Dr Fanny Louvier, University of Oxford
- fanny.louvier@balliol.ox.ac.uk
In the first half of the twentieth century, domestic service was one of the main occupations for women in both France and Britain. We often imagine these women wearing black dresses, white aprons and white caps on their heads. This popular image is not too far from the reality in Britain. All those who were employed in domestic service wore a uniform regardless of the social standing of the households which employed them. Some servants wore special uniforms like cooks or lady’s maids. Most women, nevertheless, worked as maids-of-all-work for the middle and lower-middle classes and wore a print dress with a cap and a rough apron in the morning to do heavy-cleaning duties followed by a black dress and a more delicate white cap and apron in the afternoon to welcome guests and perform lighter tasks.

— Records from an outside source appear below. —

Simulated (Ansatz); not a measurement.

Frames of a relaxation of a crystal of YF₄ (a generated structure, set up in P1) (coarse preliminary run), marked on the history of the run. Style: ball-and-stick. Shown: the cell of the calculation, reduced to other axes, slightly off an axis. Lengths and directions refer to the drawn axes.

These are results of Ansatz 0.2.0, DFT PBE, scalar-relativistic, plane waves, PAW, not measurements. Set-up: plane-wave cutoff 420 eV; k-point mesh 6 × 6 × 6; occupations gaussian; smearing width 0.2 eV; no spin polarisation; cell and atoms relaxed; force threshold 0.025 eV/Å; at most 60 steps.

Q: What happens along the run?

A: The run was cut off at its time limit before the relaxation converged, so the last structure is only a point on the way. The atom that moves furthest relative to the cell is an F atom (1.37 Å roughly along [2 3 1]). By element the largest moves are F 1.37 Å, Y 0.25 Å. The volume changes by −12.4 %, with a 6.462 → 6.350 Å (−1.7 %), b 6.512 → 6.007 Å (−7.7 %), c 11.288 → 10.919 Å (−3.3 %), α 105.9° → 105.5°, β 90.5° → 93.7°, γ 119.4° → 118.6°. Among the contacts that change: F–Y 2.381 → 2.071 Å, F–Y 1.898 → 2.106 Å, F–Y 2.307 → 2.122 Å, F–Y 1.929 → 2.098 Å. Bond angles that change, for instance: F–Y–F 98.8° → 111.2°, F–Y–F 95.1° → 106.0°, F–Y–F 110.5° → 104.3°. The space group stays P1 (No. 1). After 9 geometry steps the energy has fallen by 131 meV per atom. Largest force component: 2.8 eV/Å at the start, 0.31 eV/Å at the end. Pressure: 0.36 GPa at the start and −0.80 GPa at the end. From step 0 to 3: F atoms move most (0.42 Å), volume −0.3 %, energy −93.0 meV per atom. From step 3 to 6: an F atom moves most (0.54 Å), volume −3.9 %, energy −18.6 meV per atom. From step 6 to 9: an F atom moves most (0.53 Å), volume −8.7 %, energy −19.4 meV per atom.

When I started gathering and analysing British servants’ autobiographies to study their everyday life, I discovered that uniforms were more than just work clothes, they carried deeper meanings for the women who wore them. Servants reminisced at length about how their uniform made them feel and, in particular, the way it reduced them to a fixed identity and social class, thereby suppressing their individuality and self-esteem.
When Winifred Foley, a maid-of-all-work in the 1930s, first put on her uniform at her employers’ home, this was an emotional transformation: ‘I kept trying to staunch the tears with the flannel and water in the washstand bowl. A black frock seemed to suit the occasion. I was in mourning for my lost self.’ She reflected on how servants were ‘barely allowed their identities under the uniform caps and aprons.’
British servants also suffered from the way that the uniform distinguished them from other women. As one chambermaid highlighted: ‘the greatest trouble with service is having to wear a cap and apron. Shop girls and business girls look down upon servants for that reason.’ The uniform was a central element of servants’ life stories and identities in Britain.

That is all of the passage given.